Request to reset src:mariadb-10.1 to previous known working state in Ubuntu archives
robie.basak at ubuntu.com
Fri Mar 16 00:58:39 UTC 2018
Your reply has made me notice a couple of mistakes in my proposal -
thanks. I want to acknowledge them here to minimise confusion for anyone
else reading. I've also illustrated an example of what I think is a
failed migration case below together with a solution.
On Thu, Mar 15, 2018 at 03:38:09PM -0700, Steve Langasek wrote:
> A more suitable path forward, that works for both Debian and Ubuntu:
> - The maintainer uploads to Debian unstable whatever is the correct and
> releasable version of mariadb, with a version number >= the current
> versions there (options: 2:10.1.28-3; 1:10.1.29+really.10.1.28-1)

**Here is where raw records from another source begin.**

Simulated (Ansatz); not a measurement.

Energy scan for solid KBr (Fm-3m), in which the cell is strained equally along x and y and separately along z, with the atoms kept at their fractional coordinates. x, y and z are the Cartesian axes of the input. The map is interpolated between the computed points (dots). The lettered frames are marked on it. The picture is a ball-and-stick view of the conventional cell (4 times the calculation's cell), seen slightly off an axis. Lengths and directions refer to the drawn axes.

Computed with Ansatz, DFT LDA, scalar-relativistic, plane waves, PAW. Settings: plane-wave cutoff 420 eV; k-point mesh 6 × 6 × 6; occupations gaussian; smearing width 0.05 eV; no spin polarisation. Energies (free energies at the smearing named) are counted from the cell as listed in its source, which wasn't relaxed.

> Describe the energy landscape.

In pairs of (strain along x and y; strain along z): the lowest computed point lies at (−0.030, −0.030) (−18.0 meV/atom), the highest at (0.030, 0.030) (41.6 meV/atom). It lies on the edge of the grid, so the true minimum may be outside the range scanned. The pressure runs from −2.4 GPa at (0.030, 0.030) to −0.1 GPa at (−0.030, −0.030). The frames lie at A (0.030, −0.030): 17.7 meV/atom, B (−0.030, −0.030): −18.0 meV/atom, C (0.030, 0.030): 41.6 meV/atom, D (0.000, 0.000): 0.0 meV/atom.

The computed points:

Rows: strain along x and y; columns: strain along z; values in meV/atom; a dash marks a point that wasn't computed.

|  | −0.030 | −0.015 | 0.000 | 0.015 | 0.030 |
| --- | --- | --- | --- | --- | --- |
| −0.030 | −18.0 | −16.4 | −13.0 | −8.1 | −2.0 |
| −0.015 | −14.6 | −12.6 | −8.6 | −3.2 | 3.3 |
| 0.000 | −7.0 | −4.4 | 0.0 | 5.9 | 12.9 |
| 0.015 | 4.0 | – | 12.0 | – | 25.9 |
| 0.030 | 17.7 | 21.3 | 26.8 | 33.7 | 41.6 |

> - The maintainer requests a sync of this new version into Ubuntu bionic
> - Everything moves forward.
> On Thu, Mar 15, 2018 at 01:47:39PM +0000, Robie Basak wrote:
> > I suggest that we:
> > [...]
> > 2. Re-publish exactly your known good version mariadb-10.1 10.1.28-2 but
> > bump the version string to 1:10.1.29-7really10.1.28. The binaries that
> > will build from this will all have version 1:10.1.29-7really10.1.28
> > which is higher than all binaries previously published, so should
> > publish fine. I believe this would be appropriate to fix the mess in
> > Debian too. Therefore you can do this in Debian and we can sync it over
> > in Ubuntu. This doesn't need to wait for step 1, but it might be wise to
> > have the archive admins review this entire plan first.
> This corresponds to my suggestion above.
My suggestion of 1:10.1.29-7really10.1.28 can't work because the
upstream version wouldn't match the tarball. Your suggestions of
2:10.1.28-3 or 1:10.1.29+really.10.1.28-1 are correct.
> > 3. Once the dust has settled, you can prepare a 1:10.1.28-8 or a
> > 1:10.1.29-1 (if that exists) or a 1:10.2.7-1 at your leisure, and they
> > can go into Bionic according to the normal freeze requirements. Again,
> > you can continue uploading to Debian and we can sync over to Ubuntu as
> > appropriate.
> 1:10.1.28-8 is not an option in this scenario because 1:10.1.29-6 is
> already published. But in general, yes.
Ah, right. We wouldn't be to lose the "really" until 10.2 or 10.1.30.
> Yes, once an epoch is in the wild in Debian or Ubuntu, it's irreversible.
> Others will simply need to follow suit.
> > If a PPA does not do this, then users will end up downgraded, with a
> > failed data migration and therefore broken. This is again unfortunate but
> > I think acceptable: this is the risk of following a PPA.
> It's not clear to me that there is any risk of failed data migration, since
> the versions involved are 10.1.29 and 10.1.28 - 10.2.7 is not in play.
10.2.x is in play in upstream's 10.2 apt repository for Artful, for
example. A user who upgrades from there to Bionic will end up going
backwards to 1:10.1.x. To avoid this, I think external repositories
will need to republish 10.2 and 10.3 with an epoch bump to all series,
including for Artful, as well as for Bionic. Then the user will upgrade
to 1:10.2.x while still on Artful, and so apt will then not attempt to
"upgrade" to 1:10.1.x on upgrade to Bionic.
 Or does do-release-upgrade have some magic to prevent this?